After countless calls that went nowhere, he thought he had finally proved his identity. But his six weeks of benefits never arrived.

“So I got a letter saying that my claim was legitimate, and everything was fine, and we're good to go,” Baker said. “And then shortly after that, maybe about a month or two, something came from one of the judges, saying that I did not supply documentation to validate who I was in time. When it's clearly in my records.”

So Baker had to file an appeal which now, three months later, still has not been resolved.

He has even sent emails to VEC Commissioner Ellen Marie Hess and Gov. Northam’s “Workforce Development” Director Megan Healy.

They did not respond.

It got worse when the VEC shut down for its much-delayed upgrade in November when the same fraudster somehow got back into his account.

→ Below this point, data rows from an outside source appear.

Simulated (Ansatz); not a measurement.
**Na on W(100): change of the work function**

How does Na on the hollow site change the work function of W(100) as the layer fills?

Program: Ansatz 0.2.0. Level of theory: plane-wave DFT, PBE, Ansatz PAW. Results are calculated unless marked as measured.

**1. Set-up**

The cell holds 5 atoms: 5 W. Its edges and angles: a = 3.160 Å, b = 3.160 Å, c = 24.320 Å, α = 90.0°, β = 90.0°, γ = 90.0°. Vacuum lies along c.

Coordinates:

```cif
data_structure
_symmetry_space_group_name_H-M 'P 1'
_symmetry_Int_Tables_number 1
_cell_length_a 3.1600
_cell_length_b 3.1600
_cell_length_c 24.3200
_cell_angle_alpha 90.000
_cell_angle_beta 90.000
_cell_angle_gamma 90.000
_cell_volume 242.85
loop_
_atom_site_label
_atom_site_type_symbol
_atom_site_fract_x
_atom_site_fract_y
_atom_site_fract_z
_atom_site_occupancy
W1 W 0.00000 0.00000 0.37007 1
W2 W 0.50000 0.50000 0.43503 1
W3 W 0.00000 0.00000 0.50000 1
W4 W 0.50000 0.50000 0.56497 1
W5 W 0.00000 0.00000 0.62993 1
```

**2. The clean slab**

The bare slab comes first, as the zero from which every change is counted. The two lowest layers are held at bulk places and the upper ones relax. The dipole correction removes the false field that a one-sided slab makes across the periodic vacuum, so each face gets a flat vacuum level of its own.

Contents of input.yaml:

“I'm waiting to have my appeal heard, but the person who has fraudulently taken over my account has access to and can see everything, on the portal after the upgrade,” said Baker. “I reported that. So they gave me a new PIN number. But they then told me, ‘We don't use pin numbers anymore. We use phone numbers.’ I'm like, why would you use a phone number when you gave me a document stating that I have to supply the PIN number in order for me to get any type of assistance?”

For Baker who has been working with computer systems for more than 20 years, the experience revealed the VEC's greatest vulnerability: how it verifies users. He says the new and improved VEC system is still woefully inadequate.

“We're talking about a three-decade-old problem, and you're still using a three-decade-old verification system, you know, asking me the security questions,” Baker said. “What was your high school mascot? What was your mother's maiden name? Instead of going with the two-factor verification which everybody uses now? VEC is not using it.”

As he waits on getting the benefits that put a hole in his finances nine months ago, Baker says the hacker and the VEC have both done lasting damage.

“I equate it to buying a house: you renovate it, you upgrade it and everything,” said Baker. “But you forget the one thing: you don't change the locks, so everyone else who had access to the house, still has access to your house. And that's what the VEC needs to do. Just because you upgraded it, made it look pretty, your verification process still needs to be reworked.”

VEC spokesperson Joyce Fogg said by email that while she could not comment on individual cases someone would contact Baker.

Sure enough, the morning our story aired, he got a call from the VEC saying his appeal is being processed.

As for a two-factor or multi-factor authentication, Stephanie Benson, a spokesperson for the Virginia Information Technologies Agency told CBS6 it is in place for state agencies but that a user would have to set it up themselves.

Baker says it was never offered by the VEC on its site.